NSight debugger hangs on cudaMalloc

I am trying to debug a kernel that uses some surface objects and cuda arrays. To that end I am using NVIDIA NSight with my VS2017, debugging in Next-Gen mode. However, it takes forever to run over any cudaMalloc invocation that are necessary before my kernel launches. This seems like a very basic use case. Am I doing something wrong?

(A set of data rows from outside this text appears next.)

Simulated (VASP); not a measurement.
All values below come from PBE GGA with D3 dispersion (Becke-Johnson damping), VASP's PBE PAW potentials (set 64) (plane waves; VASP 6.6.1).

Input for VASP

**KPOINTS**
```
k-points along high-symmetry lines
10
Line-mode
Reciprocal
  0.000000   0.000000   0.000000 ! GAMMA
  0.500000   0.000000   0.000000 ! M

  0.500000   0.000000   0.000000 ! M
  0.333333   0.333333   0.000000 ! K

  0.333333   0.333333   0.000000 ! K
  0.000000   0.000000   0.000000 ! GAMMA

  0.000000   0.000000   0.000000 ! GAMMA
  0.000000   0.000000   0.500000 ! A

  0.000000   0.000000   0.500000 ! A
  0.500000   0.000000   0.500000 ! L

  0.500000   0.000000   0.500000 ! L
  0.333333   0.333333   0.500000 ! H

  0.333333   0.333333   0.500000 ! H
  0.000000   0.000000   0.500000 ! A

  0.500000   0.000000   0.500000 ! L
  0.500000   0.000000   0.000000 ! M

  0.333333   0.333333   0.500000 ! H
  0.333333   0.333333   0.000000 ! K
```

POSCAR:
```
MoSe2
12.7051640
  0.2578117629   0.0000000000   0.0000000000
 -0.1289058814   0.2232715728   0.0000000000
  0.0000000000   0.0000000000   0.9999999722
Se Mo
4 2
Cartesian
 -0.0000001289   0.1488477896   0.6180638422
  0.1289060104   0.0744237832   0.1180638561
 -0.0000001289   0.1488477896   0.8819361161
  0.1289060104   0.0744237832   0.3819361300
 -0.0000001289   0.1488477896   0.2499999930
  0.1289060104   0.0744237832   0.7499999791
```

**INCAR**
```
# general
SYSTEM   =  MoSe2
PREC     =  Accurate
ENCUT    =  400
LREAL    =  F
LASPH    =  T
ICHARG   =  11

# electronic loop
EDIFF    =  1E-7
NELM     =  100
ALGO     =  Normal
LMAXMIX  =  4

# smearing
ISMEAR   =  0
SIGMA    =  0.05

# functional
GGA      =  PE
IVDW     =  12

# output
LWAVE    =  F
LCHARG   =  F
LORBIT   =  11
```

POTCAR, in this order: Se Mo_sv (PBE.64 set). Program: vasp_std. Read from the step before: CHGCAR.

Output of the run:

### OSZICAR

The following minimal code that actually does nothing but allocate, never finishes (waited several minutes) with NSight debugging.


#include <cuda_runtime.h>

int main() {
  int width = 800;
  int height = 600;

  void* devMemory;
  cudaMalloc(&devMemory, 1);

  return 0;

I am working with Visual Studio 2017 and CUDA 10.1, running on Windows 10 and GTX 780.
Nsight version: 2019.2.0.19109

I’m facing similar issues on RTX 2060 and VS2019. What’s more, “next-gen debugging” is only available after VS is freshly launched. If I let code freeze on cudaMalloc and cancel this debugging session, “next-gen debugging” becomes greyed out until I restart VS. This is really infuriating, as this is a very basic use case.

Note that the

  • Legacy Debugger supports Pascal and earlier (including the GTX780/Kepler)
    • I would expect there to be an error notification and/or message in the output view
  • Next-Gen Debugger supports Pascal and later (including the RTX2060/Turing)
    • I can't repro this on my TITAN RTX
    • Is your win10 is RS4 or later? (for WDDM driver mode debugging)
    • I'd recommend getting the latest driver (at least 425.25)

See the debugger support table (for OS/driver/GPU configuration support)

I’m running Windows 10 1903 and 431.60 drivers. Rest of CUDA stack is also at newest versions, downloaded just yesterday.